Along Spring Creek, near the intersection of State Highway 190 and US Highway 75 in Collin County, Texas, there is the Spring Creek Nature Area, a section of land set aside by the City of Richardson for public recreation. One would never guess from these photos that this area is bounded by 8-lane highways and mid-rise office buildings. There is a lot of value in these 100 acres, both economically and ecologically. Many Texas native plants call this area home, despite the surrounding decimation. And in a plot-twist at the end of this post, one will see early pioneers called this area home, as well.
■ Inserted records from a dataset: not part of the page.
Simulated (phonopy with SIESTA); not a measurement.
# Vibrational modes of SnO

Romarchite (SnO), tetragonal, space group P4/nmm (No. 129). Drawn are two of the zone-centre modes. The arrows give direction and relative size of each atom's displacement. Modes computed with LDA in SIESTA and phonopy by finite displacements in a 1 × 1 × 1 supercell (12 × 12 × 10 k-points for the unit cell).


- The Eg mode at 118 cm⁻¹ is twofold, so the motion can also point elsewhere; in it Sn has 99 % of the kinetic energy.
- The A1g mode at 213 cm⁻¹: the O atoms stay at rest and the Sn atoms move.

These are the first blooms of Gayfeather that I've spotted this season. Liatris typically blooms in the fall, even though some nursery growers will force blooms for the spring. But who can blame them? It makes a very desirable home garden specimen. These will be welcome blooms to pollinators desperate for food in the latter part of a hot and dry summer. In my last post, I detailed the Liatris in Young County and its parasitic partner, Dodder.
Sumac has several native Texas species that will make great arid garden specimens, and R. aromatica is included in this list. It stays relatively compact and is a good source of fall color, a quality atypical for much of Texas foliage. It derives its name from the strong smell when the leaves are crushed. Like most Sumacs, it provides good food and cover for wildlife.
Another repeat from last week, this Dalea was a bit more advanced in its bloom cycle.
Possumhaw puts on a great show in the winter. The flowers displayed above will give way to cherry-red berries in the late fall and winter when the leaves have fallen. This is another summer bloomer that is valuable to pollinators, and the ants in the photo agree.
Sideoats is beneficial grazing for hoofed wildlife, even if most deer have been all but exterminated from the developed area. This grass is readily used in agricultural seeding programs for livestock grazing. It is very drought tolerant and durable, judging by its use as an irrigation-free highway median planting in Dallas County.
One of two tiny flowers to identify on this site, Heliotrope is found throughout the Midwest and Southeast. Withstanding drought, it typically grows to 2 feet and then tends to flop. It is a tough annual that grows best in limestone prairies.
The second tiny flower is the Broomweed, a familiar toy for pasture-raised children. This annual is typically found in over-grazed or mismanaged sites, taking advantage of the lack of groundcover and creating monocultures.
Big, Little, and Bushy Bluestems have begun to be regularly accepted into native gardens, but Silver Bluestem has yet to reach the level of popularity found with its cousins. With the nearly reflective seedheads, it deserves its spot in the garden. This grass is typically the first desirable species to repopulate mismanaged land.
Yikes! This is an example of the destruction an invasive species can do. Vinca major is a groundcover that has been traditionally used in residential landscapes. In this situation, it has escaped a yard from a close-by neighborhood and has taken hold in this preserved ecosystem. Steps need to be taken by the City of Richardson to curb the growth of this invasive.
Pigeonberry is an attractive perennial that tolerates a good amount of shade and provides necessary food to many birds. Unlike most plants, R. humilis continually blooms throughout the warm season, often bearing fruit and blooming simultaneously.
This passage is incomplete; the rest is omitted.